[jira] Issue Comment Edited: (DERBY-5108) Intermittent failure in AutomaticIndexStatisticsTest.testShutdownWhileScanningThenDelete on Windows

Mike Matrigali (JIRA) Fri, 11 Mar 2011 16:15:23 -0800

    [ 
https://issues.apache.org/jira/browse/DERBY-5108?page=com.atlassian.jira.plugin.system.issuetabpanels:comment-tabpanel&focusedCommentId=13005899#comment-13005899
 ]


Mike Matrigali edited comment on DERBY-5108 at 3/12/11 12:14 AM:
-----------------------------------------------------------------

The more I look at this issue I think the problem is that the istat daemon 
should shutdown and not return until it has completed this 
shutdown when indexRefresher.stop(); is called from the DataDictionary's stop 
call().  For a clean shutdown of the system the store
needs all it's clients shutdown first and then it can cleanly shutdown, and 
force the database files and transaction logs insuring 
a clean shutdown with no recovery work necessary on the next boot.

By leaving the istat daemon running we can run into a number of errors that I 
don't think can be solved.  We might fix a specific one shown
up by this test but the system is just not designed to handle clean shutdown 
while stuff is still running without first waiting for the running
stuff to stop somehow.

Kristian noted in DERBY-5037:
> I think Mike's comments/observations above agree pretty much with my thinking 
> when writing the code. Seems there are several error-handling issues to iron 
> out though...
>A few specific comments:
>o I decided to not make Derby wait for the background thread to finish on 
>shutdown, as it might potentially be scanning a very large table.
>o Logging is rather verbose now during testing, but I agree it should be less 
>verbose (or maybe turned off completely) when released.
>o I'm logging a lot of exceptions to aid testing/debugging. These should also 
>go away, or be enabled by a property if the user wishes to do so. 

I now think that it was wrong to not wait for the background thread.  This 
would match the behavior of the rawStoreDaemon thread which is "owned"
by the raw store module - the module stops the daemon and the daemon waits 
around for work to stop/complete before returning from the stop, and
then the raw store continues with it's data and transaction file cleanup prior 
to stopping.   I agree it would be a nice optimization to somehow stop the 
background thread in
the middle of a big scan, and it seems like with the better interrupt support 
this should be much easier than was the case before 10.8.   I would like
some feedback before proceding from those more knowledgeable about the istat 
work.

I do think that the work rick did for DERBY-5037 is still valuable as it will 
handle much better the non-clean shutdowns that Derby can experience.  ButFor
a non-clean shutdown we might have to just live with a file left open until the 
thread or jvm exits.   But for a requested orderly shutdown of the system I 
think we should go with the top down shutdown supported by the architecture 
rather than try to fix errors encountered when top level modules are still
running while lower level modules are trying to shut down.

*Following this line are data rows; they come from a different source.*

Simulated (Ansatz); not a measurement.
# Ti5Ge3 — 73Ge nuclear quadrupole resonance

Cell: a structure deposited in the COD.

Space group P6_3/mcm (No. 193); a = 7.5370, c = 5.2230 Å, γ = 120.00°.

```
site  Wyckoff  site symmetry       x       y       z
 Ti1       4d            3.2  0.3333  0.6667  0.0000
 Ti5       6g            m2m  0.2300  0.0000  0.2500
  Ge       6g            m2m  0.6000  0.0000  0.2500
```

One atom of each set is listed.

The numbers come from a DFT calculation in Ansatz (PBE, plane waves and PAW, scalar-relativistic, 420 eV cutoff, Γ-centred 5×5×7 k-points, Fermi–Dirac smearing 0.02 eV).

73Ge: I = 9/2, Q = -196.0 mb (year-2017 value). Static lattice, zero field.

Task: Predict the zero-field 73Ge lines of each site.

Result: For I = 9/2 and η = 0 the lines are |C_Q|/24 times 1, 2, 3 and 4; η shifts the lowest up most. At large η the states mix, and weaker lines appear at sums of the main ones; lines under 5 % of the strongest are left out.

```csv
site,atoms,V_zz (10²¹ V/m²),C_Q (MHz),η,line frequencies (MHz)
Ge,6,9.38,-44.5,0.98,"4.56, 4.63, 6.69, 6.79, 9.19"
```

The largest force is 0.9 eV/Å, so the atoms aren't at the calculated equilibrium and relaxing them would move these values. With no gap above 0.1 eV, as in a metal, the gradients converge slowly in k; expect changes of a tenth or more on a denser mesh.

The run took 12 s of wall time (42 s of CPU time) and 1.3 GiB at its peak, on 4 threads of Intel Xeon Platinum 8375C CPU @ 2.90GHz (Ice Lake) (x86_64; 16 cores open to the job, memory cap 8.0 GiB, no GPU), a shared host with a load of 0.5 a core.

      was (Author: mikem):
    The more I look at this issue I think the problem is that the istat daemon 
should shutdown and not return until it has completed this 
shutdown when indexRefresher.stop(); is called from the DataDictionary's stop 
call().  For a clean shutdown of the system the store
needs all it's clients shutdown first and then it can cleanly shutdown, and 
force the database files and transaction logs insuring 
a clean shutdown with no recovery work necessary on the next boot.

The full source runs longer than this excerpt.